If cash-strapped universities want an easy way to save money, Lawrence B. Martin, a professor of anthropology at the State University of New York at Stony Brook, has an idea.
By tallying faculty output in areas such as publication rates in scientific journals, Mr. Martin has concluded that there could be as much as $1-billion to $2-billion in extra salaries sloshing around U.S. higher education, needlessly lavished by institutions on faculty whose low teaching loads aren’t justified by their research output.
“If the least scholarly and productive 20 percent of faculty, who are effectively producing little or no scholarship, are receiving reduced teaching loads,” said Mr. Martin, who runs a side business supplying major research institutions with data about their faculty’s productivity, “then the cost of that is staggering.”
Assaults on the teaching productivity of faculty are a longstanding feature of academe. But with universities facing prolonged budget pressures, while armed with new tools to quantify output, the demands are likely to grow.
The current governors of Texas and Florida, for example, have pushed their universities in recent years to improve their measurements of faculty workloads, convinced that stricter expectations for time spent teaching will help balance education budgets.
And California, which is bracing for the possibility that its public universities will soon need to start turning away tens of thousands of qualified students, is being pressed to consider similar steps. The American Council of Trustees and Alumni, in a report this summer, offered California universities a series of suggestions for coping with tighter budgets, including tracking “the number of courses taught and student credit-hours generated by each tenured, tenure-track, and non-tenure-track professor.”
But in terms of using modern computational rigor to carry out such ideas, and then demonstrate real savings, it’s still early days. Many universities have begun collecting better data on faculty performance. Mr. Martin’s company, Academic Analytics, now claims as clients a majority of the membership of the Association of American Universities. So far, however, universities appear to only be starting to figure out how to make extensive use of the new information.
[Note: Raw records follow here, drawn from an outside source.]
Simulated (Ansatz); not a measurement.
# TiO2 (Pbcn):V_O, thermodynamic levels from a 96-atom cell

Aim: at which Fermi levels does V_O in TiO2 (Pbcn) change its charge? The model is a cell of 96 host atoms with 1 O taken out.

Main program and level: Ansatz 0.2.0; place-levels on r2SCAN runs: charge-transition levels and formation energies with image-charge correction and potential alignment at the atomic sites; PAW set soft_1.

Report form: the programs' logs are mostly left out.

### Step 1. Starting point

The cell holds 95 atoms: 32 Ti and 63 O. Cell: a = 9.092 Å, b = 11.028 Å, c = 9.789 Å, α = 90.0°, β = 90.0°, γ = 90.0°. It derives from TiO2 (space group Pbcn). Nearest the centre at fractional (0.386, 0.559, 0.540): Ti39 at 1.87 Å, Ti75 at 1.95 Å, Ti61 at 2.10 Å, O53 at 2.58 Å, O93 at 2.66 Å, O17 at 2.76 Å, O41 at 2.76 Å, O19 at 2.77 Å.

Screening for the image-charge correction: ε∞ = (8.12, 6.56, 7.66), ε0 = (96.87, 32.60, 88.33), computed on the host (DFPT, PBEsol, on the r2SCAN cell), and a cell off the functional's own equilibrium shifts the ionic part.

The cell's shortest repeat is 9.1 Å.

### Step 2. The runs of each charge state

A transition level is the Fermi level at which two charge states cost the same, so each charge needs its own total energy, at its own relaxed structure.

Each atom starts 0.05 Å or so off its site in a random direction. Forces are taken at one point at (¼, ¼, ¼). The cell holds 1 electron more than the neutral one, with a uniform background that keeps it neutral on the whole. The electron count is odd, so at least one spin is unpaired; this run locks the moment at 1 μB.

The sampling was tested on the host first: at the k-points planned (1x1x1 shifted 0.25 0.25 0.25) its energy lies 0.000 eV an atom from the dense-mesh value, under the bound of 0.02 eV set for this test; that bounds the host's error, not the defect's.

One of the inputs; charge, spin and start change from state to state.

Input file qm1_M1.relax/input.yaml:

And the initial signs suggest that, while there may be many benefits to universities of better understanding the work being done by faculty members, large-scale cost savings are not likely to be one of them.
Not Big Savings
One of the most well-developed work-load-accountability programs is at Iowa State University, where the traditional system of posttenure review has been bolstered with broad new definitions of what makes a successful faculty member, as well as with positive and negative repercussions for those who perform well above or below expectations. The measures can include teaching and participation in extension or outreach programs, and the rewards can come in the form of salary bonuses. Repercussions can include loss of pay or firing.
The program was driven by Elizabeth Hoffman, a professor of economics who recently retired as provost. The new system, Ms. Hoffman said, is based on a fundamental understanding that every faculty researcher wants to be productive, and on a recognition that traditional definitions emphasizing journal publications don’t necessarily capture all the skills that universities should encourage and value.
Faculty at many universities often feel abandoned by their institutions when their research fails to meet standard measures of scholarly value, said Ms. Hoffman, a former president of the University of Colorado system. And such faculty don’t necessarily feel they’ll be rewarded if they respond by shifting gears to put an emphasis on teaching, she said. “I think we’ve been able to change that at Iowa State,” Ms. Hoffman said.
In its first set of 81 posttenure reviews, 16 faculty members were rated “superior” and only four were rated as performing “below expectations.”
The system’s embrace of measures beyond research can encourage professors to take on more courses, and the prospect of low ratings can lead some faculty to leave, Ms. Hoffman said. But over all, she said, such performance incentives are not something universities should regard as generators of budget savings on the scales suggested by Mr. Martin.
The figures $1-billion to $2-billion figure are “awfully large” numbers, she said.
‘Everyone Has Merit’
Mr. Martin, a former dean of the graduate school at Stony Brook, based his estimate on the assumption that the lowest performing 20 percent of faculty, in terms of research and teaching, represent about 35,000 professors nationwide, at an annual cost of salary and benefits of about $150,000 to $200,000 apiece. But Ms. Hoffman said she believed the lowest-performing faculty are already paid relatively low salaries, and unlikely to get raises.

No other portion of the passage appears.